Talk in Washington; Action in Beijing and Brussels

What's wrong with this headline? In Washington, D.C., there’s an ongoing debate about whether big oil and gas companies should keep their huge tax-payer funded subsidies. Meanwhile, in Beijing, the government is strategically maneuvering to capture the economic benefits of the future clean energy economy. A study released this week concludes that China’s green tech industry raked in $65 billion last year – making it the world’s leader in green tech production by revenue.

The green tech market contributed an impressive 1.3% of China’s GDP, boosting China’s rank based on percentage of GDP to #2. Windmill production giant Denmark scored highest with its green tech sector contributing 3% of its GDP.

The study (conducted by Roland Berger Strategy Consultants and commissioned by the World Wildlife Fund) also ranked the US. Guess what? We’re way down the list at #17.

While our leaders fail to set comprehensive energy policy that steers us toward a green economy, the Chinese have laid out a series of national carbon reduction goals, renewable energy production targets, and incentives to grow the green tech manufacturing sector.
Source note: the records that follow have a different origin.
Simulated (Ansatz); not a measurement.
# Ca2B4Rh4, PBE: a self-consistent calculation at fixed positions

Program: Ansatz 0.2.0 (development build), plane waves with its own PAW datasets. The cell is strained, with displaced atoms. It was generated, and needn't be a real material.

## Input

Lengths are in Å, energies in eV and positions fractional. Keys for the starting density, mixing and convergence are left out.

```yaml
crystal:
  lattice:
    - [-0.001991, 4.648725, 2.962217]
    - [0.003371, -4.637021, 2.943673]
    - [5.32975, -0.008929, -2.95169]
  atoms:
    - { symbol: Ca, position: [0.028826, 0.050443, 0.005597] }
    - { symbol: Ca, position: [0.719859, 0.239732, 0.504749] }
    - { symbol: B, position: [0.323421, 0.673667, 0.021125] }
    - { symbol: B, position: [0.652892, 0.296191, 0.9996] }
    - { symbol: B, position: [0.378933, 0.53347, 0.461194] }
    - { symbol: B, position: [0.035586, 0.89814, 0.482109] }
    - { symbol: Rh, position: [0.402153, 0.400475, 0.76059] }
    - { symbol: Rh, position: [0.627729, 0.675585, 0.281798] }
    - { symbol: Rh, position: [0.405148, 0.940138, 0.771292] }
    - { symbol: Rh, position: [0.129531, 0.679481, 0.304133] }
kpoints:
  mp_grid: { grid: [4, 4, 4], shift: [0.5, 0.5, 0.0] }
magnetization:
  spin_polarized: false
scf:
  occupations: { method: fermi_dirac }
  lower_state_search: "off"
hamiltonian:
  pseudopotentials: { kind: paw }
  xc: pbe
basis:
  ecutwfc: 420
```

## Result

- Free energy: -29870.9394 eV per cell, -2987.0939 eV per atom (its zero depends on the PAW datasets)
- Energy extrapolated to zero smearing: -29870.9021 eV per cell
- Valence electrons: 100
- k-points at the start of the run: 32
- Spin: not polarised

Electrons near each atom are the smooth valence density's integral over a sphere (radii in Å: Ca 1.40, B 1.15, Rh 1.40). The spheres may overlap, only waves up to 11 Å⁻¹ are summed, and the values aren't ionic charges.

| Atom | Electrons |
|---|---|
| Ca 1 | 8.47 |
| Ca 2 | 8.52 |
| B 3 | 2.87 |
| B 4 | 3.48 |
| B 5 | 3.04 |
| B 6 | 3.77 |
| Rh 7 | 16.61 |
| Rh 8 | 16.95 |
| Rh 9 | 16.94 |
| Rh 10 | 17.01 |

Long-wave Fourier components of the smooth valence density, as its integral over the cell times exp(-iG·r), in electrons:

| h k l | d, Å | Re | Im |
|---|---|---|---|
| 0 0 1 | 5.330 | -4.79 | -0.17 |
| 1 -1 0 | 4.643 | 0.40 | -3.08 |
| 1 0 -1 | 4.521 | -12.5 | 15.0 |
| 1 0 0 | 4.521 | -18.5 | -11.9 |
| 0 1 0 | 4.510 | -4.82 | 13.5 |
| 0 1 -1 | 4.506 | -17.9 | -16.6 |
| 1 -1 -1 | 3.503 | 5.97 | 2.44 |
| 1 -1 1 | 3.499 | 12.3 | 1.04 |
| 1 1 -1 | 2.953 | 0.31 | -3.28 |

While we debate preserving subsidies for companies in mature industries like oil and gas, the Chinese are building windmills, solar farms, and electric vehicles. And as they make these strategic investments, they are perfecting techniques to cost effectively manufacture the solar panels, windmill generators, and electric vehicle batteries.

Wake up Washington! The game is on. There’s no debate in Europe about the need to expand renewable energy generation. There’s no debate in China about the need to become energy independent. Both have made the decision that clean energy is the future and are taking action. That’s why two other European Union countries find themselves in the green tech top five list for highest GDP percentages - Germany and Lithuania.

The oil executives fighting for their subsidies have one thing right: incentives do create and help grow jobs. Strange how we never hear the oil and gas industry making that point when the renewable energy sector seeks incentives. And unlike the subsidies embedded in the tax code for oil and gas, solar incentives are structured to attract private investment first, which is then met by a very modest incentive. Over the four years of the highly successful California’s Solar Initiative, for example, more than $4.5 billion of private investment flowed into the state as a result of the program according to GreenTech Media. And solar energy production creates more jobs than any other form of energy generation.

So the bottom line is rather than wasting time lampooning oil and gas or debating drilling for oil our government could be making meaningful policy that ignites our green tech industries of the future while it curbs our carbon emissions and weans us of foreign oil. That’s something worth throwing a tea party over.